September 30, 2021
As the new academic year gets underway, you may be among the 1L students who are quickly adapting to the long reading assignments and the late nights of case work. You may also be adjusting to your first legal writing course, where you’re expected to learn to research and write like a lawyer all in one semester. It’s daunting.
If you’re freaking out even a little, don’t worry, 1L, you’re not alone.
Drum roll, please! Introducing your guide to acing your first-year legal writing course! (And for those of you who snoozed through your first-year legal writing course, here’s a brief refresher.)
Take this seriously
Legal research, writing, and analysis usually consists of conducting a lot of research on a legal issue, writing a brief or a memo, and arguing your case to “judges,” who are usually your course professors. Some lawyers consider it to be one of the most important classes law students take in their entire law school experience because it teaches a glimpse of practical experience rather than textbook knowledge. If the people hiring new lawyers think it’s important, you need to take it seriously.
“I write every day in my practice,” said Dylan O. Drummond, counsel at Gray Reed in Dallas. “As an appellate lawyer, 90 percent of my job description is legal writing.”

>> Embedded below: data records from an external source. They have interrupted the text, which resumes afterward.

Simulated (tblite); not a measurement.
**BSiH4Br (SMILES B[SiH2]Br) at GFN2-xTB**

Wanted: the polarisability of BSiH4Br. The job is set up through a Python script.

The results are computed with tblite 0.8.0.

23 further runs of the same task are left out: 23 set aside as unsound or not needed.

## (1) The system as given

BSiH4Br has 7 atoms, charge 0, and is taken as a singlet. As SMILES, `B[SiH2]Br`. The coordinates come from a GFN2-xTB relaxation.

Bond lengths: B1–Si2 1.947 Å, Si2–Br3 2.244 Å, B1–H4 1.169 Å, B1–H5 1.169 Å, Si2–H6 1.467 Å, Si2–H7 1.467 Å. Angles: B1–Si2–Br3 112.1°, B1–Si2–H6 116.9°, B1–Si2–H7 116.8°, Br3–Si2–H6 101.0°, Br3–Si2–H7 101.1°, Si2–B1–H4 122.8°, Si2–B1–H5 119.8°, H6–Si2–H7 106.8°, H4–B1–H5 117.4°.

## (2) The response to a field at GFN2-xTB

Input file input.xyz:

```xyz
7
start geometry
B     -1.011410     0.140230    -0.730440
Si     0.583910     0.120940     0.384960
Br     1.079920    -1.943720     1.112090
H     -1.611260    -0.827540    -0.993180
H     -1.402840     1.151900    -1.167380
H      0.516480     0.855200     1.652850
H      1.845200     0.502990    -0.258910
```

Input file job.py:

This isn’t true only for appellate lawyers. All lawyers do some form of
legal writing 90 percent of the time.
“Most times I’m preparing a brief to an appellate court,” explained Drummond. “Other times, my legal writing may be consumed by dispositive trial court briefings or even correspondence to courts or opposing counsel. Learning to be precise, clear, credible, and easy to read in my legal writing is crucial, no matter who the audience may be.”